Musician’s View – España!

MCO’s España! can be heard in Melbourne on Thursday 6 September at The Deakin Edge, Federation Square and Sunday 9 September at Melbourne Recital Centre

MCO: Spanish music has a very particular flavour. What can audiences expect to hear in these performances?

Emma: Anyone who has had the good fortune to visit Spain can attest to its vibrancy. From the imagination of Gaudí’s architecture to the relaxed tapas culture, it is absolutely overbrimming with life, colour and art. This is ever-present in its music, which is evocative, passionate and always infused with dance rhythms. Imagery and storytelling are central to Spanish music, as seen in the opening work of this program, La oración del torero (The Bullfighter’s prayer). In his work, Turina effectively juxtaposes the tumult of the arena with the calm of the bullfighter praying to God for protection. In his España suite, Albéniz provides charming vignettes of Spanish life. The movements take inspiration from different regions and cities, a sultry tango and the delightfully lopsided Zortzico dance rhythm that originates from the Basque Country. In Danzas Españolas, Granados also evokes the images and sounds of his homeland. His dances range from a lively fandango to a rustic, foot-stamping folk dance from the Aragonese region.
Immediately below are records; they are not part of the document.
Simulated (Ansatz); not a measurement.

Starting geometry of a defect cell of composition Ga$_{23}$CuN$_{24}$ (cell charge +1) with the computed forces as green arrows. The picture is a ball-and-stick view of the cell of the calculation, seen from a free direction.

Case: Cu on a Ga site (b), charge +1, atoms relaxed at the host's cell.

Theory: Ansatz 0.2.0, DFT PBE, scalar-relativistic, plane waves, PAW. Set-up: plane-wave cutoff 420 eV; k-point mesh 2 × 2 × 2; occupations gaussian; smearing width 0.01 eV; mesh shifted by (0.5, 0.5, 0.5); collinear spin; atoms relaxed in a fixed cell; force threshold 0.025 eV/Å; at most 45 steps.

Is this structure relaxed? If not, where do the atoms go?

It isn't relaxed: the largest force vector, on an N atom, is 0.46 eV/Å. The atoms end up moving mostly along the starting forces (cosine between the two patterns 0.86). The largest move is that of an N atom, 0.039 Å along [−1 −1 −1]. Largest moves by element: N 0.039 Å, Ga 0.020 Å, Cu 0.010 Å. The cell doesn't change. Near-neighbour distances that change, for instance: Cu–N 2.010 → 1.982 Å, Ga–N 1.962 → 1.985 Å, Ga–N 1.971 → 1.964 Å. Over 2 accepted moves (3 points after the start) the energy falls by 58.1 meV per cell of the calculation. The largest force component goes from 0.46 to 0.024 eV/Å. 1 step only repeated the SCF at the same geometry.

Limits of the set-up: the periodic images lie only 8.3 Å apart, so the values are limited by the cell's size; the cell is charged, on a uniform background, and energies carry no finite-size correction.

MCO: The Rodrigo Concierto de Aranjuez is music that often makes it onto “best loved classics” lists. What makes this music so special in your opinion?

Emma: With this work, Rodrigo transports the listener to the Aranjuez region in Spain, a place he loved visiting with his wife. The first and third movements employ charming folk-style melodies and pulse with the vitality of dance rhythms, conjuring images of flamenco dancers with castanets. There is plenty of opportunity for the solo guitar to shine with florid, virtuosic episodes. But it is the second movement that is the showpiece of this concerto. The hauntingly beautiful melody first introduced in the cor anglais weaves its way through the ensemble. It eventually leads to an ecstatic version for the full compliment of the orchestra after an extended cadenza for solo guitar that explores the technical and expressive range of the instrument. It is an exquisitely crafted movement and will undoubtedly be a highlight for the musicians and audience members alike.